How are you?… and where are you ?
I’m at home in Sydney , finishing off some music . Im really good by the way…

Tell us about the new single “Moonlight” ?
“Moonlight” was written about a big night out in Sydney. its semi autobiographical. I wrote the words on a napkin in a club one night and sang them into my phone. Then I created the idea with my collaborator Steve Mellare, and we just crafted the song very quickly. I was so happy with it , i knew it had to be a single. It was the final track written for the album, along with another song “Roll The Dice”, which sounds nothing like “Moonlight”. It's my dance pop moment on the record. 

You’ve got an album in the works, what can you tell us about it?
The album is a long time coming, BUT it is coming in the next few months . I have about 17 songs already to go. The album is very electronic. quite old school dance, massive 90’s influence. I was listening to a lot of Pet Shop Boys and 90’s Rave at the time. Steve (Mellare), my producer is a massive fan of New Order and a lot of electronica. We meet somewhere in the middle. I also love the pop sensibilities of Kylie Minogue, Britney… good pop, well-written pop, so I have a healthy dose of that in there too. I have my collaborations with Chunky Astronaut and a hot feature with a female rapper MZ Sammy G, who slayed her verse in the track “Round N Round”… 

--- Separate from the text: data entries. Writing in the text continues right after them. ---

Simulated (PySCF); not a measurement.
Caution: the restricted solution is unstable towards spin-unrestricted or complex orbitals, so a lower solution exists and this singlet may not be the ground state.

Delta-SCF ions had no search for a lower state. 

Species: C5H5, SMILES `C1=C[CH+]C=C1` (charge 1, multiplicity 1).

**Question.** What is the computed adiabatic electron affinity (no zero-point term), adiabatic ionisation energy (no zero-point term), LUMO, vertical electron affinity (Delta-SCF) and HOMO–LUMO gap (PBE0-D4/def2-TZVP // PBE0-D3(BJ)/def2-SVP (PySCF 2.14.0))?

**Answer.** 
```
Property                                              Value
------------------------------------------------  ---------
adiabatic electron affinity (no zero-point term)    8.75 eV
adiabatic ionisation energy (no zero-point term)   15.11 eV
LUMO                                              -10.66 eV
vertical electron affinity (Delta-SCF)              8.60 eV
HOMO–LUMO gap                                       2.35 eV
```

Is there a video planned for “Moonlight”?
yes Im doing it in a week, without giving too much away , think projections, lots of colours in darkness... Moody, sexy... 

You have Chunky Astronaut again remixing your track , and also DJ James Tobin. How did that come about?
I always have the “Chunky Man” on a single, as i think he’s awesome, and he delivers kickass remixes. The remix by James Tobin is brilliant. Im a big fan of his work as a remixer and a DJ. He’s an amazing DJ, so I just sent him a request and he said yes. Some remixers have a little ego about doing work, but he was amazingly easy to work with, and he delivered the goods. Its getting good spins in Europe, which is all I can ask for . He’s very talented, and I’m glad Ive got him now before everyone wants him. His remix of Greg Gould is hot. I would love to have him do more remixes. Who knows?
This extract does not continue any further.